Dividers are used when you have one component that runs way faster than another component, a common one being the RAM and FSB. In your BIOS, you'll either see a couple of options for running your RAM. It'll be either in fractions (3/4, 5/6) or speeds (133, 166,200). If your BIOS runs dividers with fractions, just take the FSB speed you are running and multiply it by the fraction to get the RAM speed you would get (ie. 250mhz fsb x 5/6 = 208mhz RAM). If your BIOS runs dividers with speed grades divide the speed grade by 200 (default fsb) and then multiply by FSB (ie. 250mhz fsb x 166/200 = 208mhz RAM). Memory dividers are great when you have a board that can handle really high FSB speeds but the RAM cannot be OCed as high as the FSB. Ideally it would be great to run a 1:1 speed ratio FSB to RAM, but since that is hard to achieve, dividers are the next best thing.

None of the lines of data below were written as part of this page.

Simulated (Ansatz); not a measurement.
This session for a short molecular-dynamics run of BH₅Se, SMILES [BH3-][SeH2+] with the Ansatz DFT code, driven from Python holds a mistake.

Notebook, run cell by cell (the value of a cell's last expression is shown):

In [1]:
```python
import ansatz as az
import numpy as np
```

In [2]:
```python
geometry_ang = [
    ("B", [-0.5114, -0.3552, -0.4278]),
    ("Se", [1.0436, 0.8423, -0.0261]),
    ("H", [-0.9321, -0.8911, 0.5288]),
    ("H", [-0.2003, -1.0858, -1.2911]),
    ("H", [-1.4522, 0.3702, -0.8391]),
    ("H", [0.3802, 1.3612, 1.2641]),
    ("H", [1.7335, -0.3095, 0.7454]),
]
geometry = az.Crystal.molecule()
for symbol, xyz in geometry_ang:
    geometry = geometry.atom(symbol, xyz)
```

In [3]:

here's how the overclocking guide defines RAM dividers.

CPU/RAM Ratio, FSB/RAM Divider, etc - This allows you to run your mobo and CPU at a different clock speed than your memory. However, generally w/ AMD boards, a ratio of 1 (1:1, 3/3, 4/4, 5/5, etc) will yield the best performance. Running your mobo and CPU at 200mhz FSB w/ a memory ratio of 6:4 (memory running at 133mhz) will not be very advantageous.
now i don't fully agree with this because i can gain more performance out of my current proc by running a 133 divider at tighter memory timings rather than running slightly looser timings and a higher memory speed.